Growing Your Child’s Vocabulary
Children’s imagination is powerful and surprising. It is able to create fantastic worlds and develop their abstract minds for hours. However, Charles Chaplin was right when he said “imagination means nothing without doing”. Imagination, per se, produces only dreams. If we want our dreams to turn into reality the first thing we need to do is to express them in an idea. And for that, we need words.
We often hear kids complaining that they are not able to express something they’re thinking, some dream they had or something they’ve learned. It is most frustrating for them (think about how hopeless you feel when you can’t make yourself understood in a foreign country), so increasing their vocabulary is important to improve their communication capacities and boost their self-esteem.
Also, a kid that can properly express himself will find it easier to understand his feelings and emotions. Those “something’s going on but I don’t know how to explain it” moments that all parents hear at least once start to decrease when their little brains are able to find the right words.
To help you with this, here you have three useful ideas:
1. Try to not scale down your language too much when you are talking to your kids: we don’t go by “vroom vroom”, we go by car. We don’t have a “woof woof”, we have a Bulldog. That is not “boo boo”, it “hurts”. Even if they sound adorable when they make mistakes or when they misplace words try to always correct them nicely.
2. When playing with them, try to broaden the stimuli you use instead of using “children only” material all the time. A good example is this website, for instance.
3. If your child can read don’t rush to explain to him the meaning of new words. Buy him a good dictionary and make him search for the definition. Forget the Internet. The slower process that comes with the physical search is more effective for remembering new word meanings.
And finally, a tool for you to try, the word jar.

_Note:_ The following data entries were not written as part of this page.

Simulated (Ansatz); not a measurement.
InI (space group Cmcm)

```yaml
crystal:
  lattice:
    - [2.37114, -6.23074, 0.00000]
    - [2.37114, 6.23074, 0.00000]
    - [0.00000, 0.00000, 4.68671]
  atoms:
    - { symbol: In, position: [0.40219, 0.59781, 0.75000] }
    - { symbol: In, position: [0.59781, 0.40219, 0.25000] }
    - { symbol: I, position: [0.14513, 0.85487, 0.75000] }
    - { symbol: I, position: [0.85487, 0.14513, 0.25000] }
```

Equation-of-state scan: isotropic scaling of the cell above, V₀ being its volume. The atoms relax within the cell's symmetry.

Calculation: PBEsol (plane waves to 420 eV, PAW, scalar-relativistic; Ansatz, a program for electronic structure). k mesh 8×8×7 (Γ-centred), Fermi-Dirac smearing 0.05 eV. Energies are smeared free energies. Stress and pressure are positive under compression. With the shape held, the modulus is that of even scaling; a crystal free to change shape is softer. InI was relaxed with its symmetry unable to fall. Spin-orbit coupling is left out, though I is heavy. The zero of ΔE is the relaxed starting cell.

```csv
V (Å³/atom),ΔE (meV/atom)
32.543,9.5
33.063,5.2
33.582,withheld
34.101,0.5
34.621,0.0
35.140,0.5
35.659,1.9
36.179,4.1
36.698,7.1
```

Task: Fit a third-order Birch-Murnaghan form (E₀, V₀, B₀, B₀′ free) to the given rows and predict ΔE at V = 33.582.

Find a jar; (you can also use a box) and label it “words”. Every time your child comes in contact with a new word, make him write it on a piece of paper and put it inside the jar. You could also do this with the second language they are learning at school. Carry the jar with you on those occasions where you have to sit for long hours (at the doctors, when traveling…), or save it for a rainy day.
Ask your child to take out one word and to try to form a sentence with it. With practice words become familiar, and we can throw the learned slips of papers away and substitute them with new ones. Easy, fun and really effective.